Will the Government Shut Down This Week?

Probably not, but here are the disputes that could make it happen.

Joshua Roberts/Reuters/ZUMA


President Donald Trump’s 100th day in office will see the federal government shut down if Congress can’t come to a budget agreement by the end of the week. Congress needs to pass a funding bill by the end of the day Friday, or else federal programs will no longer be able to spend money on Saturday, Trump’s 100th day in the White House.

Both Republicans and Democrats are largely content to maintain current funding levels by passing a continuing resolution rather than hashing out an entirely new budget. (The budget Trump introduced earlier this year calls for massive cuts across nearly every part of the federal government except the military.) But there are a few policy differences that could muck things up and send federal employees packing next week. And Republicans can’t count on getting enough votes from their own caucus to pass a spending bill, since Senate Democrats can filibuster any measure they find objectionable.

Here are the issues that could prevent a deal:

The wall

Trump might have promised throughout the campaign that Mexico was going to pay for a border wall, but everyone in Washington knows that if Trump is actually going to begin construction on the wall, he’ll need Congress to appropriate the funds. So far, that’s a nonstarter among Democrats.

Last week this looked like it could be the disagreement that would break the government. But on Tuesday, Republicans handed Democrats a funding plan offer that doesn’t include the wall.

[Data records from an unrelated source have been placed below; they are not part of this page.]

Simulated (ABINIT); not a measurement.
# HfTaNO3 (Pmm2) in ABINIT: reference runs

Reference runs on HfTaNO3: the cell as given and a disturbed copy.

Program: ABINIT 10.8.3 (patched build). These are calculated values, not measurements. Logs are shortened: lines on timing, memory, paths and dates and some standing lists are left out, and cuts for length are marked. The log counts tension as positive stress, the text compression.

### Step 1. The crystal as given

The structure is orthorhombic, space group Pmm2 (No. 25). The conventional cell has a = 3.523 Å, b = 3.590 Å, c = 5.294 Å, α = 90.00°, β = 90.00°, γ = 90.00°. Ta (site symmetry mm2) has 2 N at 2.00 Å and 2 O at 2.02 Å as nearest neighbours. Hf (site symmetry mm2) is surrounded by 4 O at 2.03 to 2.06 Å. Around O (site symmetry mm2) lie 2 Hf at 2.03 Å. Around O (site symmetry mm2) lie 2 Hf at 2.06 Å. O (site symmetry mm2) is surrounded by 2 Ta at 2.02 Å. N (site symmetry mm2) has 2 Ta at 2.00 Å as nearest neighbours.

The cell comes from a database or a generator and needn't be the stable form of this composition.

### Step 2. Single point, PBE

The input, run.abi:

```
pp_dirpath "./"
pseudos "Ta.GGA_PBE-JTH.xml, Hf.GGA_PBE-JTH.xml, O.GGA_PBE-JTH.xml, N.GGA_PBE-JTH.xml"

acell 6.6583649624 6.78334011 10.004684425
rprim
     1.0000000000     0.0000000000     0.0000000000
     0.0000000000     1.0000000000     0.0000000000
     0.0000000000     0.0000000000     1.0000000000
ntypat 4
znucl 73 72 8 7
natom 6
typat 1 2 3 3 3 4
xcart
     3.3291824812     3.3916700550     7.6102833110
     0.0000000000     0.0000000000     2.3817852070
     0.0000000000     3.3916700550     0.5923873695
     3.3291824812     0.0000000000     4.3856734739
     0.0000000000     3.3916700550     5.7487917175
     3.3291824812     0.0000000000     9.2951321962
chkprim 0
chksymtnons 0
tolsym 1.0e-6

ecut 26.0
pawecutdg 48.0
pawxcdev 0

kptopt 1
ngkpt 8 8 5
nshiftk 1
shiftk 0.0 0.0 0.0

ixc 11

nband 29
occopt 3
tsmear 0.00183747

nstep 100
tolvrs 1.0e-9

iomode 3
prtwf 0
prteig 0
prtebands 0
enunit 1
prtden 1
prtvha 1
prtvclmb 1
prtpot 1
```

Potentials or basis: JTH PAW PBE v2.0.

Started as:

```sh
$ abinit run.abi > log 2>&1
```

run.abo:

Still, Trump could insist on getting at least a partial victory on the wall. On Tuesday morning, he took to his favorite medium to reiterate his plans:

Obamacare

Despite Trump’s goal of seeing the Affordable Care Act repealed during the first 100 days of his presidency, Republicans haven’t settled on a repeal bill that can clear the House, let alone the Senate. But as Mother Jones explained last week, Trump has a backup option that he could pull out if he truly wants to send the ACA marketplaces into a death spiral. The White House doesn’t need congressional approval to end funding for a provision of the law that forces insurance companies to offer lower deductibles, copayments, and other out-of-pocket expenses to low-income families. Cutting off those funds would cause premiums to spike and more insurers to leave the marketplaces.

Earlier this month, Trump threatened to do just that in order to get Democrats to help Republicans repeal Obamacare. Trump’s famed negotiating skills backfired this time, and some Democrats now say they’re willing to block the spending bill and shut down the government if these funds aren’t included (though the message hasn’t exactly been unified among Democratic leaders). Unfortunately for Trump, it sounds as if House Republicans might agree with the Democrats. “I don’t think anybody wants to disrupt the markets more than they already are,” Rep. Tom Cole (R-Okla.), who chairs a House subcommittee on health care, told the New York Times earlier this month, saying he supports the funds.

Defense spending

It’s the least likely of these three issues to prompt a shutdown, but Democrats and Republicans are still hashing out the details of defense spending levels. Trump asked for a ton of extra money—a $54 billion increase—for the Pentagon budget. Democrats are fine with a more modest defense spending hike, but only if it’s paired with extra spending for domestic programs, as has been the case in the past few budget deals. On Tuesday, Senate Minority Leader Chuck Schumer warned that his party wants to maintain that same ratio for the current deal.